I usually try to avoid getting into dust-ups with critics writing in my own newspaper, but I can't avoid coming to the late Robert Altman's defense after reading Richard Schickel's nasty, dismissive review of "Robert Altman: The Oral Biography" by Mitchell Zuckoff, a new book about the man who brought us "MASH," "McCabe & Mrs. Miller," "Nashville," "The Player," "Short Cuts," "Gosford Park" and any number of other smart, funny and challenging films.

My primary problem with the review is that if Schickel has no respect for Altman as a filmmaker, how would he possibly be in a position to give a fair review to an exhaustive biography of the man? And it's certainly obvious that Schickel loathes Altman's work, since he starts out by ridiculing "MASH" as "a basically witless film," then moves on to trash the rest of Altman's oeuvre, saying that "misanthropy -- with a strong admixture of misogyny -- essentially substitutes for ideas in his movies and his characters are, in effect, characterless."

Long_Goodbye-poster1 Schickel seems especially aggrieved that Altman was a boozer and a pothead who -- as Schickel puts it in the first sentence of his review --  "never passed an entirely sober day in his life." In fact, Schickel seems obsessed with Altman's licentiousness, admonishing Altman over and over for his freewheeling ways, as if he were the first filmmaker ever to use and abuse a variety of intoxicants. He comes off like a schoolmarm, rapping Altman on the knuckles for having a good time, calling him "permissive," "addled by his addictions" and claiming that even in "MASH," everyone in the movie "appeared to be perpetually, mumblingly stoned."

Largely because Zuckoff writes admiringly of Altman's work, as have so many other critics, Schickel throws the filmmaker's biographer under the bus, claiming that Zuckoff "basically knows nothing about filmmaking and film history." I could go on, but you get the point. It would be an understatement to say that Altman admirers were outraged by Schickel's dismissive attitude to one of the great filmmakers of the late 20th century. Speaking to this point, I received a letter from Alan Rudolph, who linked up with Altman as an assistant director on "The Long Goodbye" before carving out an important career as a filmmaker himself, making such movies as "Welcome to L.A.," "Choose Me" and "Afterglow."

Rudolph's entire letter is attached at the bottom of this post, but here is his artful description of Altman's special gifts as a filmmaker. As Rudolph writes:

"Altman was an innovator. His films might seem casual, but intentionally so. They were behavioral in appearance, but carefully crafted with ideas, and strong on consequence. Having served as a screenwriter for Bob, I can personally attest to his rigorous attention to writing. He just didn't want the result to seem written.... Bob knew that continuously working in the rough was the best way to find his jewel. His biting humor never spared reality nor himself. The painful absurdity of it all. There was nobody like him during his professional peak, and there isn't now."
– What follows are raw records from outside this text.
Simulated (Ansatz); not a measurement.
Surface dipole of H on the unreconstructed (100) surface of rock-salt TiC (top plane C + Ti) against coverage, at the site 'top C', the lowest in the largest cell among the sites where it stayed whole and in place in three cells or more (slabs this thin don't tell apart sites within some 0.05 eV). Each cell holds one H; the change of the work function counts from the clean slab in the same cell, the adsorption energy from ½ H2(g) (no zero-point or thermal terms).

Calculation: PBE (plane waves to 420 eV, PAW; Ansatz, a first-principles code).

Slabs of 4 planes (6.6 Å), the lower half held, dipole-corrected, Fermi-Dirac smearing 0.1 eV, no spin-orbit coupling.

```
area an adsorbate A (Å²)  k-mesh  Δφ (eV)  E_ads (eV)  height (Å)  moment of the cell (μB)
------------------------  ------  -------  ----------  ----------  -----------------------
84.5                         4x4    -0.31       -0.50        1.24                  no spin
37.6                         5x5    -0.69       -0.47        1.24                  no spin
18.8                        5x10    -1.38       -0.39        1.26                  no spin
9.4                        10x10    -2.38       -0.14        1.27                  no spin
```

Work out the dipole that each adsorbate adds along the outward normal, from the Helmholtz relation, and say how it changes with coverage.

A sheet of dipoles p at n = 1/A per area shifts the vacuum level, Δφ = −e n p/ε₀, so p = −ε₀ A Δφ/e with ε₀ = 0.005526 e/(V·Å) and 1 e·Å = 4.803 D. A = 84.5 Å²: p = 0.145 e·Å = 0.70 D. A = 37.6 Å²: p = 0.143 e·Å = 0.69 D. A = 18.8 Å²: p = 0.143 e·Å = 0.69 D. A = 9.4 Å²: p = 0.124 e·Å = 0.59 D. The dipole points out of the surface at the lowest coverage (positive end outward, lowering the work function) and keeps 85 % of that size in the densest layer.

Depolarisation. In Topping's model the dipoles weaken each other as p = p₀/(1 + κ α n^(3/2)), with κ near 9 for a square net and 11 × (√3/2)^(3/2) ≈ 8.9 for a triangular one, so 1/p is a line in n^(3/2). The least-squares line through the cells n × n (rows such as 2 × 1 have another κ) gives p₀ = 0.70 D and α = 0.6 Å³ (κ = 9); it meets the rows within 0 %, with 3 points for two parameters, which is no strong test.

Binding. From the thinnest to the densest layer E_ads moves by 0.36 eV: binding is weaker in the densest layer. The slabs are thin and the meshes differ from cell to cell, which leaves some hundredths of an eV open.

Well said, Mr. Rudolph. As for me, all I would ask of anyone who might be on the fence about Altman is to seek out one of his many adventurous films and watch for yourself.

You'll never be bored and you'll almost always be amazed by what an original, unsentimental approach Altman had to the art of cinematic storytelling. The UCLA Film & Television Archive has a salute to Altman coming up soon, starting with a Nov. 13 screening of "The Long Goodbye," his 1973 comedy that is a personal favorite of mine.

I'll keep you posted on future events as they unfold. Now, here's Rudolph's letter in defense of Altman:

Dear Editor,

Obviously your reviewer waited safely in his lair until Robert Altman
moved on, then bravely said what's been eating at the traditionalist
core of his film soul for years.

He negates Altman because of his life style. Would he dismiss
Huston's drinking or Hitchcock's sexual repression as influences on
their film gifts? Basically, this review says Altman was something new
and different when he made his mark, but the reviewer never really
bought it. So now Altman must be overrated and unimportant. What
has been universally accepted -- that Altman was the one of the greatest
American directors of his generation, an honor automatically inserting
his name into every serious evaluation of cinema forever -- your
reviewer claims was wayward opinion. He simply knows better.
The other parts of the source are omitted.